The raw sugar is dissolved in water, and the solution is purified by straining and by filtration through animal charcoal. The syrup is then boiled. In order to preserve the colour of the sugar, and to prevent loss, this boiling is conducted in vacuo, as by this means the temperature required is much less than would be necessary with the ordinary atmospheric pressure.
The evaporation having been completed, crystals of sugar form throughout the mass of syrup. To separate these crystals from the liquor which surrounds them, the aid of circular motion force is called in. A mass of the mixture is placed in a large iron tub, the sides of which are perforated with small holes. The tub is then made to rotate with prodigious velocity; its contents instantly fly off to the circumference, the liquid portions find an exit through the perforations in the sides, but the crystals are left behind. A little clear syrup is then sprinkled over the sugar while still rotating: this washes from the crystals the last traces of the coloured liquid, and passes out through the holes; when the motion ceases, the inside of the tub contains a layer of perfectly pure white sugar, some inches in thickness, ready for the market.
579. Circular motion is peculiarly fitted for this purpose; each particle of liquid strives to get as far away from the axis as possible. The action on the sugar is very different from what it would have been had the mass been subjected to pressure by a screw-press or similar contrivance; the particles immediately acted on would then have to transmit the pressure to those within; and the consequence would be that while the crystals of sugar on the outside would be crushed and destroyed, the water would only be very imperfectly driven from the interior: for it could lurk in the interstices of the sugar, which remain notwithstanding the pressure.

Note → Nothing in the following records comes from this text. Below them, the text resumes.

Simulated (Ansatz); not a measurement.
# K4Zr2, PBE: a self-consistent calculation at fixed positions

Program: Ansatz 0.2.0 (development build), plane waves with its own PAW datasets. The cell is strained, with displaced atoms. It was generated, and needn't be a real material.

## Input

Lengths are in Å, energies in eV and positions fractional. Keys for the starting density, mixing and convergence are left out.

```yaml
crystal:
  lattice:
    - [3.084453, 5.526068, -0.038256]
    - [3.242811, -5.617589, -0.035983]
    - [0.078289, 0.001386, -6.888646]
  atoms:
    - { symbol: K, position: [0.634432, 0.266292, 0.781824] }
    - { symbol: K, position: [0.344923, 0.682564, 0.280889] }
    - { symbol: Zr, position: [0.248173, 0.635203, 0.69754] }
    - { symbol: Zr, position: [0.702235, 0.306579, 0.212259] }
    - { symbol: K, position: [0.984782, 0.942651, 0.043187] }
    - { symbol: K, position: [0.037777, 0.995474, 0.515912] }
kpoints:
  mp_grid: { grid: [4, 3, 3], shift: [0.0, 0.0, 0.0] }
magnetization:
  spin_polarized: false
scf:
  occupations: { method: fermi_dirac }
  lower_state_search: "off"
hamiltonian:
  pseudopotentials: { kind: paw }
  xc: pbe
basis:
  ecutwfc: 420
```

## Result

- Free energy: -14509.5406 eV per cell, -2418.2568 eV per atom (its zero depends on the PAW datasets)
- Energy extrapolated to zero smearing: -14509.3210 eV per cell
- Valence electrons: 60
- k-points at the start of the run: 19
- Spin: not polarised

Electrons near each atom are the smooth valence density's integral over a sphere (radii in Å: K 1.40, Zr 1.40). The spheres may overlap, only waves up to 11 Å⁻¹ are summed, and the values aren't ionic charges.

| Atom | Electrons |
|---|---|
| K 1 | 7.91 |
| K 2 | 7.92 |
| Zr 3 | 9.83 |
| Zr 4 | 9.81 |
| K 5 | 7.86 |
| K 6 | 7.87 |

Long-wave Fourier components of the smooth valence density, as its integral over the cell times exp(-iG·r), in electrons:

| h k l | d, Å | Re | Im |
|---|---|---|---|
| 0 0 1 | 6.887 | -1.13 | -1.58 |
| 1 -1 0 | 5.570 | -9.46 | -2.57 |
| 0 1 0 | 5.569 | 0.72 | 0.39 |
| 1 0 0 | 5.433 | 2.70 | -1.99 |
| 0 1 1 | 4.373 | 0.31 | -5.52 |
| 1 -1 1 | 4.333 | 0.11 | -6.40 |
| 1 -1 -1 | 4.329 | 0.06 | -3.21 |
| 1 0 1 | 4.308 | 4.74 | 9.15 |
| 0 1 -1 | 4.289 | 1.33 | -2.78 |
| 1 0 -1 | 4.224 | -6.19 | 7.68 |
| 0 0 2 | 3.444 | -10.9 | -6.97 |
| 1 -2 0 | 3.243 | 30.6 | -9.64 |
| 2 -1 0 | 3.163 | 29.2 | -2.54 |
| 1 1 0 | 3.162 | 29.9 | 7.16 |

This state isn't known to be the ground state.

580. But with circular motion the water must go, not because it is pushed by the crystals, but because of its own inertia; and it can be perfectly expelled by a velocity of rotation less than that which would be necessary to produce sufficient pressure to make the crystals injure each other.
THE PERMANENT AXES.
581. There are some curious properties of circular motion which remain to be considered. These we shall investigate by means of the apparatus of [Fig. 80]. This consists of a pair of wheels b c, by which a considerable velocity can be given to a horizontal shaft. This shaft is connected by a pair of bevelled wheels d with a vertical spindle f. The machine is worked by a handle a, and the object to be experimented upon is suspended from the spindle.
582. I first take a disk of wood 18" in diameter; a hole is bored in the margin of this disk; through this hole a rope is fastened, by means of which the disk is suspended from the spindle. The disk hangs of course in a vertical plane.
Fig. 80.
583. I now begin to turn the handle round gently, and you see the disk begins to rotate about the vertical diameter; but, as the speed increases, the motion becomes a little unsteady; and finally, when I turn the handle very rapidly, the disk springs up into a horizontal plane, and you see it like the surface of a small table: the rope swings round and round in a cone, so rapidly that it is hardly seen.